Despite the town’s opposition, Crandall’s school went ahead and enrolled more than 15 Black girls from Boston, Philadelphia, and Providence. Store owners refused to sell Crandall and her students food, clothing, and supplies. The well near Crandall’s house was filled with manure, her house battered with stones and rotten eggs. Citizens of Canterbury made attempts to prosecute Crandall’s teenage students using an obsolete 1750 vagrancy law that threatened whipping and weekly fines. One 17-year-old student was arrested after receiving a warning; wealthy Crandall supporters responded by bankrolling a $10,000 fund to fight such arrests, preventing Canterbury’s authorities from punishing the students.
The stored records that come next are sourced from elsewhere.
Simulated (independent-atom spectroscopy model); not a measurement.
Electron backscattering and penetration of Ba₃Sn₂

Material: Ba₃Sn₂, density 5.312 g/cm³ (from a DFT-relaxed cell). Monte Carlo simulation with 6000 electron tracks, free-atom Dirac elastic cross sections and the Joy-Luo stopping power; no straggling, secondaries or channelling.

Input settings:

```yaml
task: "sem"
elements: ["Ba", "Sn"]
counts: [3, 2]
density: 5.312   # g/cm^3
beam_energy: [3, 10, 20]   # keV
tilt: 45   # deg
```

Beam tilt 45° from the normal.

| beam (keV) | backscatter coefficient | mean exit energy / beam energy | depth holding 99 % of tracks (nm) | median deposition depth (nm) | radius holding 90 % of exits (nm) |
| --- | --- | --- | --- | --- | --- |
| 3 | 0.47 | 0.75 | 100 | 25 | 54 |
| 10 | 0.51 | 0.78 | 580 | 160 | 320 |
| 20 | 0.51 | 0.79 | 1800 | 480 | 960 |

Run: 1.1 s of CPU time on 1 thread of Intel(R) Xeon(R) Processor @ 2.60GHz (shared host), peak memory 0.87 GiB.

Crandall was arrested and tried twice under the new Black Law. In the first trial, the jurors could not agree to convict her even though the presiding judge endorsed the law as “constitutional and obligatory on the people of the state.” A second before the state’s Supreme Court was dismissed on a technicality. But legal success offered no protection. After a failed attempt to burn down Crandall’s house, her windows were smashed. For safety, supporters told Crandall to abandon her mission. The school closed in September 1834.

As a local historian later wrote, “If the Canterbury people had quietly accepted the situation and left them in peace the difficulty would soon have ended.” But the town’s racists would not quietly acquiesce to anti-racist education. What animates much of today’s white backlash to critical race theory is the same germ that caused anxiety over Black education in Canterbury. And formal bans on CRT or similar anti-racist teachings—now law in eight states—have again created an environment of intimidation. As Crandall’s loss and similar indignities targeting today’s educators show, that force can have a power even greater than law.